The original parts were manufactured by Carnegie Manufacturing in the late 1800s.
With their new Additive Manufacturing module at the university, McConnell and his students were well-equipped to find a solution. To properly complete these tasks, there was a critical need for accuracy and the utmost attention to detail. Their scanner of choice? Artec Space Spider.
A high-resolution 3D scanner with blue-light technology, the Space Spider is ideal for capturing small objects and the fine details of larger objects. Offering high accuracy and brilliant color, Space Spider takes on complex geometry, sharp edges, and parts that are typically difficult to capture. From human ears to industrial parts, Space Spider makes an excellent scanning solution, used on its own or in combination with another Artec 3D scanner.

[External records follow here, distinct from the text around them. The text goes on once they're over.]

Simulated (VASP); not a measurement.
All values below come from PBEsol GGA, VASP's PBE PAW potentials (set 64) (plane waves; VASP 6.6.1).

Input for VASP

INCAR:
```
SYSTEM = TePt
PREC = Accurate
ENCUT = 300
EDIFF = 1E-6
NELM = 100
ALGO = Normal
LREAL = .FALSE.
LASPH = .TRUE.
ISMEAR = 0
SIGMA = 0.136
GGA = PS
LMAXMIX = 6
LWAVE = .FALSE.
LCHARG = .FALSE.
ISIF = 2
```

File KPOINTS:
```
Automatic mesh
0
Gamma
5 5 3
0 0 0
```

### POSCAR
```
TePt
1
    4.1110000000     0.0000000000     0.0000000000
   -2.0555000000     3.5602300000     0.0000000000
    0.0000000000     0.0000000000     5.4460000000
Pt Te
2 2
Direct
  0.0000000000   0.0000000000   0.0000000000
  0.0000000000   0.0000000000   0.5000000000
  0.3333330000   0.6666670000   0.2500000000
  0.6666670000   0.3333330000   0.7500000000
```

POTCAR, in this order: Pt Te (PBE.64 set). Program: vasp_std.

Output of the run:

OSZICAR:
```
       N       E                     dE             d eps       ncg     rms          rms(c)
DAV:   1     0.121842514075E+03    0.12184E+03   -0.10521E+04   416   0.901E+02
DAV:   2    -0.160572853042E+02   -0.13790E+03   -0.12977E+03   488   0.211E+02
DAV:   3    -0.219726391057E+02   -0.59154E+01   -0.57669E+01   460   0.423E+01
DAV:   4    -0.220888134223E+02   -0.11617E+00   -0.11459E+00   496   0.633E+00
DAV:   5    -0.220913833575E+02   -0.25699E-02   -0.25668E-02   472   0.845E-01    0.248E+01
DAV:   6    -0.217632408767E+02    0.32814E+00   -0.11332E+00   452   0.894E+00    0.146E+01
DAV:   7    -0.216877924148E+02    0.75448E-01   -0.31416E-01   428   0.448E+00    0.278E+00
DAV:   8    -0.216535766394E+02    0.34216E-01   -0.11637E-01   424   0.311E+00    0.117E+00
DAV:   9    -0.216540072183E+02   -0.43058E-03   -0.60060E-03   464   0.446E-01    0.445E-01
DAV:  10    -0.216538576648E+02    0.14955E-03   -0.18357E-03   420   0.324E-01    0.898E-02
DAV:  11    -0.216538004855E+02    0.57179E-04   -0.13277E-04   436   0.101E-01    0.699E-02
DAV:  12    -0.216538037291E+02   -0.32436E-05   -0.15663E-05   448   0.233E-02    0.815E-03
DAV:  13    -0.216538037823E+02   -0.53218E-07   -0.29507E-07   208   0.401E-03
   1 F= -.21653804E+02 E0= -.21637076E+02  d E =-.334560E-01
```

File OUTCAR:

“My students and I were able to scan the brass bracket in order to at least have a digital file of it,” said McConnell. “We scanned that as well as another item used for the shelves, and then printed several.”
A new, freshly-printed part, ready for cleanup (left). The original brass bracket (center). A new tidied up part, following 3D printing on an SLA printer and processing (right).
Capturing highly accurate and authentic scan data initially required some trial and error for McConnell and his team. “I realized that increasing the light setting as well as sensitivity allowed for better scanning,” he said. “After leaving the sensitivity at a fairly low level and increasing the light level, the scans were more accurate. I also found that getting only two large accurate scans was better than several scans, and easier to align, too.” He added, “Any other parts will be a breeze!”
After being aligned and processed in Artec Studio, the digitally preserved parts were then printed on SLA and FFF machines.
With the part now scanned and printed for various uses such as preservation, fundraising, and to contribute to the history of the original library, the team is looking forward to creating sand molds of the 3D-printed versions with the intention of bringing to life a few precious pieces made of brass or bronze, or for inexpensive steel or iron alternatives.
“So far I have recreated approximately 200 of the shelves at no cost to the library, all of which were sold for $40.00 each,” McConnell said.
A newly created shelving unit made from 3D models of the original parts
With this project, McConnell and his students found a solution that was formerly not possible. “Previous methods would include your typical shop measurement tools: Micrometers, scales, calipers, and so on,” he said. “The Space Spider allowed us to measure parts with organic shapes that were difficult, if not impossible, before.”
And the work done here is only the beginning. “We have also been asked to conduct a 3D printing and scanning demo at our local library,” said McConnell, who also works with local high and middle schools. “Our library and local businesses are on board.”